Cigarette are laden with them. Alcoholic drinks too. So are gambling products. I’m talking of course about health warnings.
In these industries, companies must add warnings to their adverts. They must let people know if there is a risk if consumers use their products.
The same is true for advertising financial products.
Let’s have a look at some examples.
The mortgage lender
The most common one you’ll see is:
Your home may be repossessed if you do not keep up repayments on your mortgage.
You might find this with HSBC, Barclays Bank or Halifax. When most people read this, it is often in smaller print. It is reasonably clear what this means. But could the warning be even clearer?
If you do not pay your mortgage on time, we may take away your home
If you make the passive voice active, you draw your reader’s attention quicker.
The short-term lender
If you take the London tube, you might see:
WARNING: LATE REPAYMENT CAN CAUSE YOU SERIOUS MONEY PROBLEMS. FOR HELP, GO TO MONEYADVICESERVICE.ORG.UK
This looks like a warning on a beer bottle. You understand it when you read it. Payday lending companies are only too aware of negative press. So they chosen to be more direct and responsible.
The property investment company
Like most investments, you may get back less than you put in.

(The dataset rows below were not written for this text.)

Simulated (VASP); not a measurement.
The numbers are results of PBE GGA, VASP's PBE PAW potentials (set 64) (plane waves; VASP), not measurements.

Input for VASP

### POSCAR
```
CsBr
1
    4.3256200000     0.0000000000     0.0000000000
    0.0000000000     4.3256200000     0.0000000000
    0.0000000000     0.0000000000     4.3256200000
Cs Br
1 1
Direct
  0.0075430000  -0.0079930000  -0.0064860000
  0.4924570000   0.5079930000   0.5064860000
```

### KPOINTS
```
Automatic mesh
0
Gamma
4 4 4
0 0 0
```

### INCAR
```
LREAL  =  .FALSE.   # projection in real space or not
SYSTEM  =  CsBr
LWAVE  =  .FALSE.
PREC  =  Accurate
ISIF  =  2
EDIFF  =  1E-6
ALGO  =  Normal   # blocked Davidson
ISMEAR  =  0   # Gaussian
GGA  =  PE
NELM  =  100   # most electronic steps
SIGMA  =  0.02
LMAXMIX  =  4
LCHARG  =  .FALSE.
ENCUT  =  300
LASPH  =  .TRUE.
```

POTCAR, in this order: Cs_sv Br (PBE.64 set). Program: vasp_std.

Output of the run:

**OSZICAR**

This is simple, clear and direct. It lets potential investors know: you can lose money as well as gain. It certainly wouldn't scare away any potential investors. And it is not hidden away in the terms and conditions.
Generally, I believe that the warnings are clear and suitable for their audience. Advertisers need to promote their product and not scare off customers.
However, warnings are only a small part of the advert. The Financial Conduct Authority’s guidance sums this up well:
Financial advertising and promotions should clearly explain what the product or service is, how it works and how you could benefit from it.
It must also be clear about the costs involved and whether there are any risks to your money.
Do you have any warnings on financial products? If so, do share them !
WARNING: In this blog, I am only looking at warnings on adverts from a plain language perspective. This does not mean I am for or against any financial product or company.